China struggles for leverage in Latin America
STRATFOR.COM's
Global Intelligence Update
May 11, 2001

Summary
China's efforts to expand its influence in Latin America can barely be described as a strategy. Its efforts to nurture new security and trade alliances have been an inch deep and a mile wide. Unless it backs up its rhetoric with hard cash and can offer the region the same or more than the United States, Europe and others, it will gain only a marginal influence in Latin America.

Analysis
As part of a strategy to increase China's involvement in regional security and trade circles, President Jiang Zemin paid official visits to several Latin American nations in April, including Cuba, Argentina, Uruguay, Brazil and Venezuela.

But while senior Chinese officials have made several visits to Latin America in recent years, pledging enhanced cooperation, Beijing now is attempting to accomplish its goals without spending much. Compared to other regional players, China is making only limited investments. Until it significantly increases its financial commitments to the region, Beijing will remain a minor player behind the United States, the European Union and others. And until it puts its money where its mouth is, the picture China is trying to paint of Beijing as a regional power will remain an illusion.

Not surprisingly, Jiang focused his efforts on Cuba and Venezuela. Both countries - Cuba under Fidel Castro and Venezuela under Hugo Chavez - have resisted American dominance and are areas Beijing views as its best hope for getting a foothold in America's backyard.

But on both the security and trade fronts, China appears to be all talk and no action. For example, Chinese National Defense Minister Chi Haotian visited Havana in 1999 to begin negotiations over the construction of a Chinese spy base at Lourdes, adjacent to a Russian base that operated throughout the Cold War. Officials also discussed plans to modernize China's satellite-tracking base at Jaruco and a telecommunications-monitoring facility located in the Havana neighborhood of El Vedado. But Beijing has not provided the funding to build spy facilities that would be just 90 miles from American shores. It also has not moved to upgrade Cuba's intelligence-gathering apparatus. A separate military cooperation agreement with Cuba signed last year likewise has amounted to little.

The same goes for the Panama Canal. While Hutchison-Whampoa, a shipping company affiliated with the People's Liberation Army, has 50-year leases on facilities at Cristobal and Balboa on both ends of the canal, concerns the Chinese military will turn the waterway into a strategic security asset appear unfounded.

The Panama Canal is not what it used to be, at least to countries in the Western Hemisphere. It cannot handle US aircraft carriers, supertankers or other vessels over 100,000 tons. The 670,000 barrels per day of oil and oil products that transit the canal, assuming every drop went to the United States, would amount to only 6.9 percent of US crude imports and 3.6 percent of consumption.
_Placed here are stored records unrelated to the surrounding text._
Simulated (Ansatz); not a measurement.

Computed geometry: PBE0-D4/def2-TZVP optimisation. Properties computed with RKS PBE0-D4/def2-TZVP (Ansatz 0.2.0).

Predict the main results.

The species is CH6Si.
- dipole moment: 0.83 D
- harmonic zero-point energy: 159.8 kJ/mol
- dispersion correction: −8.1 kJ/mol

The canal now handles some 15 percent of goods entering or leaving the United States, including 40 percent of grain exports. Statistics from the Panama Canal's Web site point to substantially greater Asian dependence on the canal than US dependence. Atlantic-to-Pacific traffic through the canal in 1997 amounted to 74.2 million tons, while Pacific-to-Atlantic traffic amounted to 115.5 million tons. Without major improvements, the canal will become obsolete within a decade.

Moreover, China's attempts to plant a larger economic and trade footprint in the region also appear half-hearted. Money invested thus far in nourishing more beneficial trade relationships has been miniscule. During his trip, Jiang pledged US$400 million in loans to Cuba. This is a mere fraction of the between $6 billion and $7 billion in direct cash subsidies the Soviet Union provided throughout the Cold War. In Venezuela, Jiang struck a $20 million energy deal. By comparison, Venezuela recently signed a five-year oil deal with Cuba for approximately $5 billion.

China also has little to offer on trade. While commodities are its strength, high-tech exports - which the region most desperately seeks - are not. And, in some areas, Chinese commodities would directly compete with domestic production in many Latin American countries.

Clearly, Beijing must expand exponentially what it can offer or it will never be able to compete with the United States, which accounts for half of all imports and exports in the region, the European Union's trade expansion or even Taiwan. Taiwan already has invested heavily in Paraguay, as well as in portions of Central America.

China's strategy to expand its influence in Latin America barely can be described as a strategy. Its efforts to nurture new security and trade alliances have been an inch deep and a mile wide. Unless it back up its rhetoric with hard cash and can offer the region the same or more than the United States, Europe and others, it will gain only a marginal influence in Latin America.